Philo Vaihinger said...

All part of the post-progressive abandonment of the working class.

Victor said...

F. Scott Fitzgerald:
“Let me tell you about the very rich. They are different from you and me. They possess and enjoy early, and it does something to them, makes them soft where we are hard, and cynical where we are trustful, in a way that, unless you were born rich, it is very difficult to understand. They think, deep in their hearts, that they are better than we are because we had to discover the compensations and refuges of life for ourselves. Even when they enter deep into our world or sink below us, they still think that they are better than we are. They are different.”

Now, we can extend that to the upper classes, and the upper middle classes.

They, having reached their status, now want to pull up the ladders, enjoy their status, and not have to deal with people lower on the totem pole.

Buford said...

The private security wave is catching on...I think the wealthy are thinking "guillotines" and "let them eat cake"...they will continue to drain the USofA of our treasure, and put the blame on the poor...all the while they think they are safe...

Bettencourt said...

I'm sorry to read this. I know people in SF complain about Muni, but I live in LA, and every time I visit SF I'm amazed how rider-friendly Muni is compared to LA's buses - virtually every Muni stop has a large, full city route map, plus a list of the routes including how often they come by at each time of day, a fare chart, and an LED sign that tells the time, which buses are coming and how soon each of the next two buses are expected.

At an LA bus stop, all you get is a small sign listing the bus numbers, their destinations and which days of the week they run. Muni's become one of my favorite things about SF.

Anonymous said...

It's been happening in the DC area and other areas as well. The private services are MUCH better all around. Cheaper as well because work takes care of it. Plus you get to hang around a bunch of well educated, hip, upper income, socially liberal progressives.

I don't know why people are shocked or even upset. This is not the New Deal Democratic party, hasn't been for a long time. It's the New Democratic party, pass the gay marriage and cut the social security. These are linked, social liberalism is linked to plutocracy. It's the cosmopolitan and libertine values of the rich and the well off, and saying fuck you to the poors so they can't influence our lives because of their idiotic religion. Of course when adopting those values you also end up adopting their economic values.

It won't change because the left will never accept violence as a solution and that's pretty much the only one left. But if you take a look at the anti crime measures in major cities, it's just about making it nicer for the people there so the problems of their inequality don't come back and kill some rich people.

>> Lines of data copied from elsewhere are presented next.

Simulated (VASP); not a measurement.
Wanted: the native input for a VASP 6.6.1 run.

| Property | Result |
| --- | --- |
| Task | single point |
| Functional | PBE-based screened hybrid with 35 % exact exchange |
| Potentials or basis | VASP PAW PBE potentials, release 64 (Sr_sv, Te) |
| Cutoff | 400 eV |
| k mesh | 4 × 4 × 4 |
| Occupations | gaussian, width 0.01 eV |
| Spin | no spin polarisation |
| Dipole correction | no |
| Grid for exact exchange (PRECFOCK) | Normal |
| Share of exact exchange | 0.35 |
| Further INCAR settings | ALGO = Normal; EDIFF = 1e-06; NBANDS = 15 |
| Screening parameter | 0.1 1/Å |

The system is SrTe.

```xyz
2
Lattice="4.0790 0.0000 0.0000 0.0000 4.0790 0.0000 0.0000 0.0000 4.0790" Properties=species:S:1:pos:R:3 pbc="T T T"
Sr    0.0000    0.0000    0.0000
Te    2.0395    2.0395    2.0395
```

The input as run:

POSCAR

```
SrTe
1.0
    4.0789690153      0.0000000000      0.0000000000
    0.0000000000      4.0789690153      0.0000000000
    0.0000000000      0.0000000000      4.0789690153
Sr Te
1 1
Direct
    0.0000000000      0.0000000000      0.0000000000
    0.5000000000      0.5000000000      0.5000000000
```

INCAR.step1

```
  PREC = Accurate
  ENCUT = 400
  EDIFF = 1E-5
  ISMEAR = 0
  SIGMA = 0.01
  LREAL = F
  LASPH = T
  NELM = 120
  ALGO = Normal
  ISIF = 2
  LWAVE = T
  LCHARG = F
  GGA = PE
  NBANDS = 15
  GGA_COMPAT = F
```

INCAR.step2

It's always cracked me up that the most socially progressive companies and cities are the exact ones driving income inequality and cheering it on. And yet some progressives never realize that by choosing social causes, they are abandoning economic ones. They need to pick one, you're either a social progressive or an economic progressive, you can't be both.

BadTux said...

Overclocked, actually social justice and economic justice are closely intertwined, as the Rev. Martin Luther King Jr. pointed out during the last couple of years of his life. You cannot have true social justice without economic justice. And economic justice often brings social justice because we live in a capitalist society and nobody wants to turn down money from "those" people if the money gets to be good enough. Which is one reason why gays are attaining their agenda -- the gay population had sufficient economic juice to make it worth this society's while to grant them social justice to go with their economic clout.

I do agree with your derogatory opinion of "limousine liberals" who ignore economic justice while focusing on social justice. That's like ignoring water for the poor while focusing on food for the poor. Both are needed.

BTW, I often see affluent progressive types on Metro. It's the most efficient way to get around San Francisco, driving is a nightmare because there's no parking and the traffic is bumper to bumper in many cases, meaning that driving is often no faster than the bus or light rail. Unfortunately too many of those same people also rely on the private buses to get to their jobs at giant technology companies... and see no problem with that. So it goes.

BH said...

To an old Dem agnostic of small-town lower-middle-class origins, the idea of getting to "hang around with a bunch of well educated, hip, upper income, socially liberal progressives" engaged in (or at best complicit in) gutting one more public service that benefits low-income folks sounds somewhat less than enticing. You can have my seat, there, o-clock.

David said...

They (the services) are 'shoddy and second rate' because they are government services. There is NOTHING government does which is not shoddy and second rate.

Steve M. said...

Tell it to the Marines, David.

I mean that literally: Please tell some Marines -- who are government employees, after all -- that they're "shoddy and second rate."

Let me know how you make out.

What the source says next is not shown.